STEM certificates also can be valuable in the job market, but the share of women earning certificates in STEM fields decreased by half between 2000–2001 and 2008–2009.  

Community colleges should encourage women, especially low-income women and mothers, to pursue STEM certificates and degrees by stressing they’ll earn much more than in traditionally female jobs, such as child care and home health care, the report recommends.

More women choose college over a bad job

While young men will take any job they can get, young women are passing up dead-end jobs to seek more education, reports the New York Times. “The next generation of women may have a significant advantage over their male counterparts,” economists say.

“It doesn’t surprise me that in a poor economy women are ramping up their schooling,” said Heather Boushey, an economist at the Center for American Progress, a left-leaning research organization. “The real question is: Why aren’t more men doing that too?”

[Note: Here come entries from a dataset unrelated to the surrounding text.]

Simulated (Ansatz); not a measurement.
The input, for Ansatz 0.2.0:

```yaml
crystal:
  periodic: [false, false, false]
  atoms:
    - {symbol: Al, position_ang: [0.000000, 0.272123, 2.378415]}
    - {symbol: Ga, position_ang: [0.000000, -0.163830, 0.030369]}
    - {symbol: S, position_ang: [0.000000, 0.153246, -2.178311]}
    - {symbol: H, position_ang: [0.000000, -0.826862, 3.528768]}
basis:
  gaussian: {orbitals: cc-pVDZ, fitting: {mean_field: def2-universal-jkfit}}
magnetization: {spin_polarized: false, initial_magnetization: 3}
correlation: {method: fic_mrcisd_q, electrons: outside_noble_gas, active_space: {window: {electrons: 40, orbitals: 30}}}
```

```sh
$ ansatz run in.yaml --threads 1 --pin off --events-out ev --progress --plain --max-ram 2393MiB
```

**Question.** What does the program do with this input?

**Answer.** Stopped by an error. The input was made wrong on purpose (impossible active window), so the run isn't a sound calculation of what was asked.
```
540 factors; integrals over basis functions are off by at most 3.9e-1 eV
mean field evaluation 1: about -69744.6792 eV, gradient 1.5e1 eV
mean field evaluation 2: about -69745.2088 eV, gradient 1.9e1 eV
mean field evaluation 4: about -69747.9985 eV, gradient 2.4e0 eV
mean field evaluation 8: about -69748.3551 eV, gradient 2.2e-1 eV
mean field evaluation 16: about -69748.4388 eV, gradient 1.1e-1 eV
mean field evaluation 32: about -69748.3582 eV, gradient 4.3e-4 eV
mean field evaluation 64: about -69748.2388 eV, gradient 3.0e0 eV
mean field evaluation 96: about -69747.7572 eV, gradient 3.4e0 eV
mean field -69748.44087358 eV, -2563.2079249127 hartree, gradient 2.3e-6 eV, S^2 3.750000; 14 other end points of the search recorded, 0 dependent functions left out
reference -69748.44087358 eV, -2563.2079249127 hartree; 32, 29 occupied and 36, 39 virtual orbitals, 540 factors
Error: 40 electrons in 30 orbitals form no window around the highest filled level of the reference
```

Of course, women who leave work for college are gambling their investment will pay off. The Times‘ lead anecdote, Laura Baker, quit her Starbucks barista job to pursue a master’s degree in strategic communications at a private university. She hopes to work at a nonprofit.

Including the loans that financed her undergraduate education at Wartburg College in Waverly, Iowa, she will complete her master’s program next year owing about $200,000 in debt.

“I have to have faith that I will eventually get a good job that pays enough to pay my living expenses and pay back my loans,” she said, “and hopefully make me happy in the process.”

Communications specialists with a master’s start at $37,500 a year, estimates PayScale. Nonprofits tend to pay less.

It’s crazy to borrow $200,000 for a communications degree, adds Cost of College. The FinAid loan calculation website estimates a debtor who spends 10 percent of gross monthly income on repaying student loans will need an income of $213, 044.40 to repay $200,000 in student loans. “If you use 15% of your gross monthly income to repay the loan, you will need an annual salary of only $142,029.60, but you may experience some financial difficulty.”

Savvier women are enrolling in community colleges. State budget cuts have pushed up tuition, but it remains a good deal.

Most new students are women at Wake Technical Community College in Raleigh, one of the country’s fastest-growing community colleges. “We now have 6,000 students on a waiting list because we didn’t have the resources to offer more classes,”  President Stephen Scott told the Times.

 

Who graduates? White women do best

Nearly three quarters of Black and Latino degree‐seeking students did not earn a community college degree in six years, according to a supplemental analysis to Divided We Fail: Improving College Completion and Closing Racial Gaps in California’s Community Colleges. Women are more likely to graduate than men,  concludes the report by the Campaign for College Opportunity, the Institute for Higher Education Leadership & Policy (IHELP) at Sacramento State, Hispanas Organized for Political Equality (HOPE), and the Women’s Foundation of California.

While 39 percent of white women earn a degree, the completion rate is only 27 percent for black women and 23 percent for Latinas.

Minority men do much worse. Nearly 80 percent of male Black and Latino college students in California enroll in a community college. After six years, 80 percent have failed to complete a credential.

“For young black men, community colleges are critical in their hopes to learn and become prepared for the workforce so they can improve their standard of living. Unfortunately, many of our men go to community college and then disappear – no training, no degree, no strong employment opportunities,” said Deacon John Wilson, education director of the West Angeles Church of God in Christ.

The state budget crisis may mean more tuition hikes and cuts to student services, warned Michele Siqueiros, executive director of the Campaign for College Opportunity.

Black and Latino students who transfer to a four-year institution often choose a for-profit college, risking substantial debt, the report found.

Only 13 percent of Latino men and 15 percent of Latinas transfer compared to nearly 30 percent of white women.

Although Black students were more likely to transfer to a university than Latinos, they were significantly less likely to complete a transfer curriculum or earn an associate degree.